If you want wider lats, have I got an exercise for you! This one will blow up your lats like no other type of pull-up I've found. The secret to this one lies in WHERE you do the pull-up...
But I'm not very good at keeping secrets so here it is...
You do the pull-ups in the CORNER of the power rack!
I know it's hard to contain yourself at this point, but try to keep it together! Once I explain HOW to do pull-ups in the corner of the rack and WHY this corner pull-up works so good, you'll be itching to get to the gym and try it.
To really properly explain why it works so good, you first need to know how to do it so you can visualize how it works.
Now, to do this exercise, you're going to need a power rack. And that's pretty much it. Technically, you should also be able to do at least 6 to 8 reps of regular pull-ups in order to perform this exercise. But even if you CAN'T do that, I'm also going to show you a way to spot yourself so you CAN perform this exercise and get just as much out of it as anybody else.
So even if you can't do full pull-ups, keep reading!
First, stand facing the corner of the rack. Now reach up with your left hand and grip the top cross-bar with a PALM-FACING-AWAY grip (a.k.a. reverse grip) about 18 inches from the corner. Now reach up with your right hand and grip the side top beam with the same grip at the same relative distance from the corner as your left hand. You want to be sure to keep your grip even on the beams. Definitely experiment with grip width to best match your armspan when performing this exercise.
Now you're ready to pull!
Bend your knees and get your feet off the ground. You'll immediately notice the tension in your lats in that bottom position. Perform a regular pull-up movement, bringing your body up as high as possible.

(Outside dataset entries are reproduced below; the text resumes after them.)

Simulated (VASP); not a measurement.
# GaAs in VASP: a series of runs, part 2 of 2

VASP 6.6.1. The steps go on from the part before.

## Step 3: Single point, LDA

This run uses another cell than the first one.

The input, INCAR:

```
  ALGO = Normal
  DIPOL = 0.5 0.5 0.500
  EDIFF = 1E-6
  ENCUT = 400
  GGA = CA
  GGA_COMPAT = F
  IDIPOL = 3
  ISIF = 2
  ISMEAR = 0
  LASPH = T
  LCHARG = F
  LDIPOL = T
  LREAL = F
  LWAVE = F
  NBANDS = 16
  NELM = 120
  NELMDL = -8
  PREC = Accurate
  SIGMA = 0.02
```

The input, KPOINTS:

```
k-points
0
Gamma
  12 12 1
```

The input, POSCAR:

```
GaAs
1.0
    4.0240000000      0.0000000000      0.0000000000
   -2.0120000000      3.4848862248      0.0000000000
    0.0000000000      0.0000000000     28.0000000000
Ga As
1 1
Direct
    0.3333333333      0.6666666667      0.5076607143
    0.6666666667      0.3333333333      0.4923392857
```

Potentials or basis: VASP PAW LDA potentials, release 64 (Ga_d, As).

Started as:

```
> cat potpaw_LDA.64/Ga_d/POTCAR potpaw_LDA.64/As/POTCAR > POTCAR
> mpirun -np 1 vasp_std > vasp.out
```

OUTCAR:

Here's the BIG trick...as you pull yourself up, try to consciously PUSH OUTWARDS against the cross-beams of the rack. This outwards pushing combined with the pulling up puts HUGE tension on the extreme outer fibers of the lats.
So pull yourself up as high as possible then lower yourself SLOWLY and under complete control. The negative on this exercise is VERY intense and the stretch it puts on your lats is phenomenal!
As you get towards the bottom, let your arms go completely straight to maximize the stretch on the lats. Be sure to keep tension in the shoulders, though. Even though your arms are straight, you want your body to still be supported by muscle tension in the lats and not the tendons and ligaments of your shoulder joints.
Now pull back up again, remembering to push outwards against the cross-beams as you pull up.
Keep going until you can't do any more reps. It's a tough exercise and an eye-opener even for people who generally can do a lot of pull-ups!
So how do you do this exercise if you can't do a lot of (or any!) pull-ups? Self-spotting with your feet.
When you're in the rack, you can either set the safety rail or the racking pin (the hook that you rack the weight on) to about 2 feet or so off the ground. The exact height will depend on how tall your rack is and how tall YOU are. Basically, you're going to be using it as a step. As you do the pull-up, you're going to set your foot on that pin/rail and use your legs to help you get the reps.
It's important here to give yourself only as much help as you need to complete the rep you're doing, NOT so much that you're just standing up and down and going through the motions. You want to keep strong tension on the lats to get the most out of this exercise.
This technique is good not only for those who need help right off the bat but for doing forced reps when you CAN do full reps on your own. When you can't perform another full rep on your own, set your foot on the pin/rail and keep going!
You can also perform this exercise using a palms-facing-in grip, but I've found it to be less effective in terms of hitting the outer lats than the palms-facing-out version.